And so I did. changelog-rs was born. Because of my real-life circumstances (family with young children), it wasn't possibly for me to devote a huge amount of time for it, but I did try to spend as much as could. It was still not so easy, Rust's memory model (with ownership of data being very explicit in every method call) was one of the challenges I faced. It also felt like the Rust API documentation wasn't that great and easy to comprehend; either I'm too incompetent to be able to understand it, or it needs some improvements, or both.

Anyway, it was still not so easy to get things done unfortunately, and I was still frustrated about that.
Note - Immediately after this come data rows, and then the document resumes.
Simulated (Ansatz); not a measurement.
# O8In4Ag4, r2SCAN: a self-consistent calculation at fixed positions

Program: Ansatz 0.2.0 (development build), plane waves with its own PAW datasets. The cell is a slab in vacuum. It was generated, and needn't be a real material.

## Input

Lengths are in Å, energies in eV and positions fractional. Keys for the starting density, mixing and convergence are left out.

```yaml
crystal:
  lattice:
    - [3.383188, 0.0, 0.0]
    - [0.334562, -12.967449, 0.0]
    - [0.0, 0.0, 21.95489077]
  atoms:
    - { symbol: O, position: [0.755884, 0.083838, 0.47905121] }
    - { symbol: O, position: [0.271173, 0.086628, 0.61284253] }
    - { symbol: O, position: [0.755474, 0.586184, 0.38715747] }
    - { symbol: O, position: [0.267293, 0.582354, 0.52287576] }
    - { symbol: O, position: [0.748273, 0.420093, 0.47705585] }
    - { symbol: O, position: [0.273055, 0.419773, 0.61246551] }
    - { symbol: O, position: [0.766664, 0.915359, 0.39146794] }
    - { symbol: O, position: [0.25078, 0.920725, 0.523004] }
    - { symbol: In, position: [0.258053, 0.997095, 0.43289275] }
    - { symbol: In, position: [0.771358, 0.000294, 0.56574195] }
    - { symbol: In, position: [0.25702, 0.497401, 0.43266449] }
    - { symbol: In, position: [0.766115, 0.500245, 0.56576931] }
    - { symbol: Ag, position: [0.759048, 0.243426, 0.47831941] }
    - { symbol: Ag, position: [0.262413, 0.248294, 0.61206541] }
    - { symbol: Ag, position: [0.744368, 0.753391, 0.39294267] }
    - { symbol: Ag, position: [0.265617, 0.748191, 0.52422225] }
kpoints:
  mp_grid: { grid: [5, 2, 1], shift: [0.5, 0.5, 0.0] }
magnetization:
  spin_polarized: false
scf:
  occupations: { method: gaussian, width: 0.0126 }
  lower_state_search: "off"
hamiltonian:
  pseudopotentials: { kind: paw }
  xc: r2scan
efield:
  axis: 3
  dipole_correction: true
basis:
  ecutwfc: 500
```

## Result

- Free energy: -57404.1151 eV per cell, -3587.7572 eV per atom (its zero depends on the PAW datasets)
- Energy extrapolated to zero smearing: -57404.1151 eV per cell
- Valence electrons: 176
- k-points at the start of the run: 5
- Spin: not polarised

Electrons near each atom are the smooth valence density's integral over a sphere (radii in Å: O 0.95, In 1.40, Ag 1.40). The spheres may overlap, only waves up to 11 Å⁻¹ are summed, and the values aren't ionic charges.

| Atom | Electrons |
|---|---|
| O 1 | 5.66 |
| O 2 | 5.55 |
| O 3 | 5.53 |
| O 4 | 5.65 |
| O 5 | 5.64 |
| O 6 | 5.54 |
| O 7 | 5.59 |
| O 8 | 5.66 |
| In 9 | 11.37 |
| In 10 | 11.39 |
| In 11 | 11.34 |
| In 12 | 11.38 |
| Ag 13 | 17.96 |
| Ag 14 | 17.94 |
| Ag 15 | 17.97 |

Around this time, I was emailing a bit with Jack Moffit (a senior Rust developer), sharing my struggles with learning the language. One of the things I remember mentioning to him was that Rust felt so different. For me, coming from a more traditional, OOP-based background, the whole setup with struct and impl in Rust felt confusing. For example, to define a "class" with a method, you define the struct (the data type itself with its fields) and the impl implementing the methods on this struct in a decoupled fashion, like this:

pub struct GitTagParser {
    pub repository_path: String
}

impl GitTagParser {
    fn semver_tags(&self) -> Vec<String> {
        let tags = self.get_tags();
        tags.into_iter().filter(|e| match Version::parse(e) {
            Ok(_) => true,
            Err(_) => false
        }).collect()
    }

This felt very unnatural for me, but I discussed both this fact and other things I found hard with Jack and he gave some good answers both to this question and others. He explained how this is Haskell-inspired and gave some links on the thinking behind this and other aspects of the Rust philosophy. In general, he helped to improve my motivation for continuing to learn Rust, for which I am thankful - thank you, Jack!

I continued working on my program, and eventually, things started feeling gradually better. It was like I suddenly understood how I could get things done, instead of just struggling with the language! I realized that because of Rust's nature (with memory ownership being a detail that the language expects you to take responsibility for), it can be perfectly valid to write code like this:

fn main() {
    let args: Vec<_> = env::args().collect();

    if args.len() == 2 {
        let ref repository_path = args[1];
        let git_tag_parser = GitTagParser {
            repository_path: repository_path.clone() // Make a copy of the command line argument.
        };

        // ...
    }
}

There's simply no way around this. Since I don't own the command line arguments coming in, and I need to use them in a few different places, I must make a copy of the string (or at least, that's the easiest way to do it). And that's fine! It's actually an important lesson to learn, not only the mechanics for how ownership works but also the more "soft" thinking around it, "how are you expected to use this in a real-world scenario". It is my feeling now that, because of the Rust ownership model, you need to explicitly copy data more often than in other languages (like C# and Ruby). This can feel cumbersome and inefficient, more inefficient than just sharing the data like you do in these other languages, but at the same it's probably a key component in attaining the safety design goal mentioned early in this blog post.

I am still learning, and because of the previously mentioned family situation not able to do that much work on spare-time projects. The journey definitely feels more pleasant now than when it started though, which is nice!


If you have read this far and want to try Rust out, but don't know where to start, let me give you a suggestion: diesel.rs. It's an ORM designed in the way an ORM should work, in my opinion. It doesn't mandate a particular database structure, instead:

Unlike Active Record and other ORMs, Diesel is designed to be abstracted over. Diesel enables you to write reusable code and think in terms of your problem domain and not SQL.

I like that. One of the major problems with e.g. Active Record is that you are basically forced to have a particular data structure in your PostgreSQL/whatever database, which is a 1-to-1 correlation to your model classes. What if you're working with traditional ERP systems where this is not really feasible? Then you're in for problems. With Diesel, that would not be an issue at all, since it is designed to be a lower-level layer which you can then write your higher-level data abstraction code on top of.

So, if you have spare time and want to learn something new, I can definitely suggest giving Diesel a try. Since Rust 1.15 was released a month and a half ago, you don't even have to use an unstable Rust version to use it! :laughing: